Familiar Opponents Raise Budget Concerns

By Kirk Winter

If you are a municipal politician or employee in the City of Kawartha Lakes, there is a pretty good chance that you know Bill Denby and Peter Weygang.

Both individuals have dabbled in municipal politics in the past, and both still make their presence felt in the corridors of power on Francis Street.

Denby, President of the Kawartha Lakes Tax Payer Association and Weygang, Secretary of Citizens for Direct Democracy, were the only two members of the general public to register their concerns with this year’s budget process. Denby presented his concerns in person, while Weygang submitted a written brief.
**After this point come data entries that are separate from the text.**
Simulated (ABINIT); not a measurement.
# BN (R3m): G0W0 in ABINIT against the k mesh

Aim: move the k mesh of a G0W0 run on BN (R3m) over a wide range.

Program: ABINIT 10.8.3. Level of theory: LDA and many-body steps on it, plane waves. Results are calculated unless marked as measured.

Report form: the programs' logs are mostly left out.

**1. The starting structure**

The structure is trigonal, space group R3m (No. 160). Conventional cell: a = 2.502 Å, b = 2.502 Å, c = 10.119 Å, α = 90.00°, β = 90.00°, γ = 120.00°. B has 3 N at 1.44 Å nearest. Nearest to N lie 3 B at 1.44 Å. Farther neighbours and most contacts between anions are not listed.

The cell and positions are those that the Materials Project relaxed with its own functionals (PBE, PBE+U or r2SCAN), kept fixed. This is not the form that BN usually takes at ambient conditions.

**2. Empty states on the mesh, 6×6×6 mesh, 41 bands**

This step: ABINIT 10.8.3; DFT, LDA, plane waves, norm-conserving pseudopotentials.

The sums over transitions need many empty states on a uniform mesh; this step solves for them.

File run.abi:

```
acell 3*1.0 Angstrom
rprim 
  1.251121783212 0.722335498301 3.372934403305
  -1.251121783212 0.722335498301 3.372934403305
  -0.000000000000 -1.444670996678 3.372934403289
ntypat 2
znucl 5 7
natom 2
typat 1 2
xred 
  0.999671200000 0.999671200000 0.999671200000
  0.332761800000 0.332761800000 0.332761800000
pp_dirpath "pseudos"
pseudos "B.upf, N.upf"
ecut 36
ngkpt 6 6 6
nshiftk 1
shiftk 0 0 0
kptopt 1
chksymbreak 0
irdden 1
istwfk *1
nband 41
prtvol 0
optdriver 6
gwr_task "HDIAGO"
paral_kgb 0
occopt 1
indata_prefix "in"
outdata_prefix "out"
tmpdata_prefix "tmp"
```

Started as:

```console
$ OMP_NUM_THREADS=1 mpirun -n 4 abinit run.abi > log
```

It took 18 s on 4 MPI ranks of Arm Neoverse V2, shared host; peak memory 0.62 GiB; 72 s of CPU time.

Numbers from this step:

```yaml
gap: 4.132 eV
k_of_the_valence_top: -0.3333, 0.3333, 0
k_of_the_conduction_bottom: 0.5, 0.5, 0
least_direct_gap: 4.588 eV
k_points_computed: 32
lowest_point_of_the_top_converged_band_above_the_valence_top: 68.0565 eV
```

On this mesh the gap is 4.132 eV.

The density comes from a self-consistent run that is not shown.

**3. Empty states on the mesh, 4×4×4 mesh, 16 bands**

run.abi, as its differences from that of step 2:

Denby stated in his deputation that he was pleased to see cuts being made to the CKL budget, and significant amounts of money being moved into City reserve funds. He shared that there are many ratepayers in the City on fixed incomes who cannot afford the currently proposed 3.5 percent tax increase. Denby believed that one easy area for savings would be a policy change as to how often City vehicles were being replaced, with fleet equipment being kept longer. He challenged Council to bring in a budget at no more than a 1 percent increase.

Denby believes that there are many other areas in the City budget that could be cut to achieve that goal. His organization’s website on Kijiji itemizes the areas where they would like to see changes, including:

  • Cancel construction of the new Mariposa Fire Hall at the cost of $1.9 million. Denby accuses the Fire Chief of “empire building.”

  • Cancel the CKL rebranding project.

  • Reallocate the money currently for the Bobcaygeon Beach project to a new EMS building that would “benefit all taxpayers.”

  • The end of hiring more full-time unionized workers as jobs become available. His group suggests all new hires to be contract only.

Denby’s website states that CKL funds “should be spent on roads, bridges, arenas and other essential services only.”

Denby and his Taxpayer Association also fervently believe that “senior staff and their wish lists are at fault” for the City’s spiralling debt and that Council has, in essence, given control of the City over to an unelected staff.

Denby promises that he will be present for the last two days of budget debate on February 19 and 20.

Peter Weygang submitted his concerns to Council in the form of a seven-page brief.

Weygang wants a more simplified budgeting process, and more Council oversight about staff decisions. Weygang believes that debt repayment should become the priority of Council and until the debt is paid all future budgets should reflect that priority.

Weygang’s brief asked the following questions of Council and Staff:

  1. Why are user charges, licenses and fines “rising at rates that local citizenry can no longer afford?” Weygang was particularly concerned about the fines levied on “hard pressed citizens” for failure to pay their taxes on time.

  2. Why is the City spending so much money on contracted out services if the City has truly hired the appropriately qualified staff with the correct qualifications?

  3. Why does the CKL continue to support the Kawartha Lakes Conservation Authority to the tune of $1.6 million when there is “no quantifiable evidence that water quality has improved or that fish populations have increased?”

  4. Why are fleet purchases being made before “(vehicles) have completely exhausted their useful lives?”

  5. What exactly is the IT department doing with their $1.8 million personnel budget?

  6. Why does the Library Department have “one full-time supervisory staff person for every two part-time real workers”, and why does the City continue to pursue the plans for a relocation of the Bobcaygeon Library when, according to Weygang, citizens “have rejected that idea?”

  7. Why is no one focusing on the reduction of City staff, particularly those who earn over $80,000 a year when staffing is the single largest cost for the City?

Weygang concluded by suggesting that the City adopt an idea put forward by defeated Mayoral candidate Gord James that “committees of citizens sit as oversight controllers for all (City) departments.”

The deputations from Mr. Denby and Mr. Weygang were accepted by Council, and one wonders if any of the points made by either individual will raise their heads during the deliberations on February 19 and 20? Only time will tell.